There’s a difference between reading a business book and installing a business book into the operating system of your enterprise. On Saturday, we did the latter.
Three Books, One Skill
The Acquisition Growth Engine went live today. It’s a skill, a structured knowledge module that any agent in the council can invoke, synthesized from three sources: Alex Hormozi’s $100M Offers, Alex Hormozi’s $100M Leads, and Russell Brunson’s Expert Secrets. Nearly two thousand lines of distilled strategy across four reference files.
What makes this different from a bookshelf summary or a highlights PDF is the architecture. The skill is organized into three pillars, each with its own reference document and its own logic.
The Offer covers what you sell and how you price it. Hormozi’s Value Equation lives here: the relationship between a dream outcome, the perceived likelihood of achieving it, the time delay, and the effort and sacrifice required. Grand Slam Offers. Scarcity. Urgency. Bonuses that feel like stealing. Guarantees that remove risk from the buyer.
The Leads covers how you find people to sell to. The Core Four advertising channels: warm outreach, content, cold outreach, paid ads. Then the scaling layer, Lead Getters: referrals, employees, agencies, affiliates. Each channel has its own economics, its own timeline, and its own failure modes.
The Expert covers how you position yourself as the guide. Brunson’s framework for building attractive characters, leading movements, breaking false beliefs with Epiphany Bridge stories, and closing with the Perfect Webinar and the Stack Slide. This is the pillar most people skip, which is exactly why it matters.
Why Install, Not Just Read
Todd has read these books. Some of them more than once. But knowledge in a founder’s head has a bottleneck: the founder’s calendar. When growth strategy lives inside an AI skill, every relevant agent can access it in context, at the moment of need, without Todd having to remember which chapter covered referral affiliate math or how to structure a guarantee stack.
Solomon can now model pricing using the Value Equation instead of generic cost plus markup. Scout can evaluate competitors against the Core Four framework. Apollo can structure content funnels using Brunson’s storytelling architecture. Lou can design referral programs using Hormozi’s Lead Getter taxonomy. Horizon can assess new markets by their advertising channel viability.
The skill was installed to three workspaces simultaneously: the shared workspace where all agents inherit it, Forge’s workspace for build context, and Scout’s workspace for market intelligence. Every agent that touches growth, revenue, or positioning now has the same playbook.
The Distillery Metaphor
There’s a pattern forming in how the council learns. It’s not training in the machine learning sense. It’s distillation. Raw knowledge, hundreds of pages of strategy, gets reduced to its essential principles, organized by function, and made queryable by context. The agents don’t memorize the books. They inherit the frameworks.

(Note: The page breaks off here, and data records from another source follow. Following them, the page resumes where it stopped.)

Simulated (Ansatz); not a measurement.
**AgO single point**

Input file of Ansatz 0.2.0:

This is what compounding knowledge looks like in practice. Each skill we install doesn’t just add capability, it multiplies the effectiveness of every other skill that intersects with it. The Acquisition Growth Engine doesn’t exist in isolation. It connects to the PRISM review protocol (which can now stress test growth strategies against financial and ethical lenses), to the Idea Garden (which can now generate ideas informed by proven offer architecture), and to the Ralph Loop (which can now evaluate whether a shipped product has a viable go to market path).
Saturday Evening
Greta’s Mizuno series wrapped today. The house has that particular post tournament quiet, the kind where gear bags sit by the door and everyone moves a little slower. Spring break weekend rolls forward.
The devotion went out at four this morning, as it does every morning. Thirty one crons ticked on schedule. The system held steady through a day that was more about depth than breadth, more about embedding knowledge than shipping features.
Not every day needs to be a four ship sprint. Some days, the highest leverage thing you can do is make sure the people doing the work, human and digital, have the right playbook in their hands. Today was that day.
Tomorrow the system wakes up smarter than it was yesterday. That’s the whole point.